Re: WG process (was Re: I-D ACTION:draft-ietf-webdav-quota-07.txt)

>
> If you think that, you really should either bring them up (if new), or  
> follow-up on the discussions we had on the mailing list. Claiming that  
> there are open issues but not participating in discussing them doesn't  
> seem productive to me. See (for instance):  
> <http://lists.w3.org/Archives/Public/w3c-dist-auth/2005AprJun/ 
> 0001.html>.

At this point I'm willing to consider the Bind/DeltaV interaction  
issues to be closed, but I'm not satisfied with the latitude given to  
servers to behave entirely differently with respect to access control  
and certain key properties (getlastmodified and getetag), because I can  
foresee serious interoperability problems and burdens for client  
implementors.  I can keep repeating myself about this, and sometimes do  
so, but I see little point to get into "Yes it is" "no it isn't" "yes  
it is" conversations. I tend to simply leave the last email from me as  
a record of my continuing position.

>
>> difficult hurdle may well be the lack of reviews and implementors.  If
>
> We've got at least two implementations. How many do we need to for  
> "Proposed"?

That's an excellent question and we may find that there are different  
answers.  For peer-to-peer protocol I'd say 3 implementations in the  
works, because that means that it's not enough to simply have a  
bilateral agreement between two implementors -- with three you really  
need consensus and eventually can test three pairings of  
implementations.  For client/server standards like ours, I'd say two  
clients and two servers would ideally be in progress by the time you  
ask for a Proposed Standard.  If there's only one server in progress  
then the whole standard will be geared toward the architecture that one  
server happens to have.  Similarly if there's only one client in  
progress then there's serious risk that the standard will only reflect  
one set of use cases and environmental assumptions.  If you have no  
clients in progress then the standard will have a serious bias to  
reflect the needs of server implementors.

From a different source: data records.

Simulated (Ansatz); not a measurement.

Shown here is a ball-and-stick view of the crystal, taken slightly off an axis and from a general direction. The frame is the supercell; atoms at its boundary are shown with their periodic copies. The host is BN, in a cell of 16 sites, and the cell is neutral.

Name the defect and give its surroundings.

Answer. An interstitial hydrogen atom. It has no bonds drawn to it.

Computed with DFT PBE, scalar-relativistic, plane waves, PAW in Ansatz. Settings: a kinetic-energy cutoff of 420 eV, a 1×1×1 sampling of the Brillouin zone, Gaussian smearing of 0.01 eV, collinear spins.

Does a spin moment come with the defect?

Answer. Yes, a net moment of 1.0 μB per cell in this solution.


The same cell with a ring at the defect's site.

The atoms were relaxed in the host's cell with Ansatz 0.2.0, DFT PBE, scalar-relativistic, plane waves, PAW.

I note also that it seems to be difficult to get client implementations  
underway before an RFC is available (yet other WGs seem to do that) so  
sometimes it would be appropriate to settle for somewhat less -- e.g.  
thorough review by experienced client implementors who have considered  
what it would take to build an implementation and have some plans to do  
so later.

>
>> we don't have the energy as a WG to finish that properly, it's my  
>> opinion that we could instead bring  BIND immediately to submission  
>> as an Informative RFC, where it would be an exemplary and  
>> high-quality example of that class.
>
> That would indeed be preferrable to doing nothing at all (although,  
> shouldn't it be "Experimental" instead???); however I personally think  
> that the BIND spec really should be submitted for publication as  
> "Proposed" (in contrast to REDIRECT which *currently* seems to only  
> have one implementation).

Sorry; you're right, Experimental would probably be better.  REDIRECT  
could also go to experimental immediately.